Chad Hurley, one of YouTube's founders and its current CEO (who is, sadly, younger than me), has some pretty big plans for his video portal. Specifically, he's hoping for a future where people spent anywhere from 15 minutes up to 5 hours per day on the site.
So… he's like most website owners, then? I can't name a single webmaster or blogger who doesn't have the same goal. The difference is, Hurley may actually be able to make his happen.
His main argument for potential success is that mobile devices are merging with computers and televisions at an alarming rate, and as that convergence continues… the gap between "platforms" like cable TV and YouTube shrinks away. Or, in his own words:
"People think about the world of TV and the world of online video as being different ways to distribute video. But what happens when every TV is connected to wi-fi with a browser? What does that mean for your distribution opportunities? What happens when those worlds collide and it is just one thing? Instead there is just one world, the world of video, and people everywhere are putting ads against everything and there isn't a difference. There won't be a difference in the future."
He's right, of course. And not just because I've been saying similar things in my recent posts regarding the March Madness and Masters online broadcasts. He's right because… well, he's right. TV and the Internet are on a collision course, and the end result will be some strange mash-up of the two. It's probably too late to stop it if we wanted to. Now… whether YouTube can capitalize and become the top destination for content… that's the part that's yet to be proven.
And what's the strategy for taking those current users who consume 10 minutes of content on YouTube per day and turning them into couch potatoes who absorb hours at a time? It's the standard YouTube (Google) way: get better content by helping content creators better monetize their videos. From Disney and NBC down to the average Joe filmmaker, the aim is to solicit the very best quality content by incentivizing the platform for the creative community.

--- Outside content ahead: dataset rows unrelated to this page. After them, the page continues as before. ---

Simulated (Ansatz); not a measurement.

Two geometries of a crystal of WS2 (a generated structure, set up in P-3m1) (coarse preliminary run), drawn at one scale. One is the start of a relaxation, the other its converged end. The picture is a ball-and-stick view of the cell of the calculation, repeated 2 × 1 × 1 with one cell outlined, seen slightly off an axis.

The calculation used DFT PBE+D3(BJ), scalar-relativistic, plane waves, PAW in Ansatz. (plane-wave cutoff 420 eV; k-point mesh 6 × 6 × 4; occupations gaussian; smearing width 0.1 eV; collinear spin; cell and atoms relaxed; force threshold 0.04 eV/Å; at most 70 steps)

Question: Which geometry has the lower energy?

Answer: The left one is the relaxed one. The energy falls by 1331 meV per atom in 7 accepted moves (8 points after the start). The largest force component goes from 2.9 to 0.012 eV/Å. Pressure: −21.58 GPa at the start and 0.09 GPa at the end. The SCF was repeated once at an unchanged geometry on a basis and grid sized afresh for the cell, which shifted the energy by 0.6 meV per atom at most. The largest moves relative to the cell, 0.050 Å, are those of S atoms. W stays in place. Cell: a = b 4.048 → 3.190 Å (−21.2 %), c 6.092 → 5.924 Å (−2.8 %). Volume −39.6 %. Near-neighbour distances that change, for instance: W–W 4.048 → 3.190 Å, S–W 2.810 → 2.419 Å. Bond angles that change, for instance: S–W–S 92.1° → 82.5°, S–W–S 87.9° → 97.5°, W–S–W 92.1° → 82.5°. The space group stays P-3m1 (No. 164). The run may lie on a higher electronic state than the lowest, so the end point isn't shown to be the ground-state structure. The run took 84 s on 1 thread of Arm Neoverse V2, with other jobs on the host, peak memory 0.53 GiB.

So… maybe there's no real bombshell here. I'm not terribly surprised to see that YouTube wants viewers to watch video in greater volume, and intends to help make that happen by sweetening the ad revenue content producers can put in their own pocket simply by virtue of having used YouTube. What's interesting is not the strategy… but the transparency of it, along with the fact that it's coming from the CEO.
If I were Comcast or a cable network or DishTV… I'd be quaking in my boots, if only from the inevitability of it all. Content viewing isn't going online because Chad Hurley wants it to… it's going online because the public wants it to. The Internet is a freeing medium, giving viewers more control over content and viewing schedules. If Hurley can find a way to get all my favorite shows on YouTube, I'll be happy to cut the cord and send him a signed copy of my cable cancellation notice. I'm sure I wouldn't be the only one.